Rattle

A very early prototype of a unique build system.
A forward based build system, where you can make calls to cmd
. These are:
- Skipped if their inputs/outputs haven’t changed
- Have their outputs copied in if only the outputs have changed
- Can be speculated in advance
The innovation over something like Fabricate is that I have a notion
of hazards - if two rules write to the same file, or one writes after
another reads, I consider that a build hazard and throw an error - the
result is no longer consistent. For speculation, I just run commands
that look useful and don’t look like they’ll cause a hazard. If
speculation does cause a hazard, I give up and try again without
speculation.
This build system fundamentally relies on tracing the files used by system commands, and currently uses the fsatrace
program to do so, which must be installed. As a consequence of the design, if fsatrace
fails, then rattle
won’t work properly. Example reasons that fsatrace
might fail include:
- If you use Go compiled binaries on Linux or Mac then it’s unlikely to be traced, see Issue 24.
- If you a Mac OS X 1.10 or higher then system binaries that themselves invoke system binaries they won’t be traced, unless you disable System Integrity Protection (which you do at your own risk).
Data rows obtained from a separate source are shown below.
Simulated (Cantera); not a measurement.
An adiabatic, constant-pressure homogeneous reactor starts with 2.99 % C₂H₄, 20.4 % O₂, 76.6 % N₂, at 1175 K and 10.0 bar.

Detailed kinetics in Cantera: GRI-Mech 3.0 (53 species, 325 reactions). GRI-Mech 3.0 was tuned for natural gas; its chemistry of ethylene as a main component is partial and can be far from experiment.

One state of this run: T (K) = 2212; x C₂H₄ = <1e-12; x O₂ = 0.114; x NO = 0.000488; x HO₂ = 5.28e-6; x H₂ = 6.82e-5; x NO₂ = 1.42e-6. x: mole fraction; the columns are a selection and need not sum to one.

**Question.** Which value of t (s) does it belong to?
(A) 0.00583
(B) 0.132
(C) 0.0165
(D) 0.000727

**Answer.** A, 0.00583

- If you use statically linked binaries on Linux they probably won’t be traced.
It is possible to write alternative tracing mechanisms that wouldn’t have these limitations, for example:
- Bigbro uses
ptrace
so works for Go binaries and statically linked binaries.
- traced-fs is an unfinished file system tracer that implements a user file system that would also work for Go binaries and static linking.